While consistent with recent historic trends of other Silicon Valley companies, Swan’s suggestion comes at a time when American policymakers are beginning to appreciate the adverse economic and strategic consequences of such outsourcing. Were Intel to embrace this option, Taiwan Semiconductor Manufacturing Company (TSMC) would likely be the new beneficiary. That would represent an “own goal” for Intel, as it almost certainly extends TSMC’s advantage in technical execution.
Swan parroted the now standard justification used by all offshoring advocates, suggesting that it mattered little where the chips were actually manufactured. He’s wrong for a number of reasons, many of which were noted by his predecessor. In a New York Times op-ed written by Teresa Tritch shortly after Grove’s death, Tritch articulated Grove’s opposition to outsourcing:
“[T]hose lower Asian costs masked the high price of offshoring as measured by lost jobs and lost expertise. Silicon Valley misjudged the severity of those losses, he wrote, because of a ‘misplaced faith in the power of start-ups to create U.S. jobs.’
“Mr. Grove contrasted the start-up phase of a business, when uses for new technologies are identified, with the scale-up phase, when technology goes from prototype to mass production. Both are important. But only scale-up is an engine for job growth — and scale-up, in general, no longer occurs in the United States. ‘Without scaling,’ he wrote, ‘we don’t just lose jobs — we lose our hold on new technologies’ and ‘ultimately damage our capacity to innovate.’”
Not only would outsourcing damage Intel’s capacity to innovate, but additionally, it would undermine the impact of recent legislative attempts to rebuild the country’s semiconductor manufacturing capacity. It would also exacerbate America’s supply chain reliance on Taiwan for customized semiconductor manufacturing. That in turn raises the prospect of a significant manufacturing disruption were Taiwan to become the focus of a conflict extending beyond today’s hybrid economic warfare between Washington and Beijing, due to the fact that so much customised semiconductor manufacturing already takes place in the country via TSMC.

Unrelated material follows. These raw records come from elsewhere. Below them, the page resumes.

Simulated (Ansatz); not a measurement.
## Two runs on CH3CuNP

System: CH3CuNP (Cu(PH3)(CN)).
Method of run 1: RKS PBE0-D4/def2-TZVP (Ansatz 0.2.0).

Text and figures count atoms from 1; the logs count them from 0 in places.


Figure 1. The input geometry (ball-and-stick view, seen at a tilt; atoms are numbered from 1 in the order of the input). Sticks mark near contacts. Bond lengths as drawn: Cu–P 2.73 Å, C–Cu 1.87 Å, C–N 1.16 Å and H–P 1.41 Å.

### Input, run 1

To address this geostrategic vulnerability, some commentators have suggested that the U.S. should contravene the country’s agreed-upon “One China” policy and move to re-establish formal diplomatic relations with Taiwan. Undoubtedly that would be viewed as highly provocative by Beijing, as it would breach the agreed terms of the 1979 mutual recognition pact, thereby increasing the possibility of a full-scale invasion from mainland China.
Economic competition that potentially degenerates into out and out war would be disastrous for everybody. As David Arase, Resident Professor of International Politics at the Hopkins-Nanjing Center of the Johns Hopkins University School of Advanced International Studies, recently contended in the Asia Times, “Even an unsuccessful invasion of Taiwan would cause a supply chain disruption.”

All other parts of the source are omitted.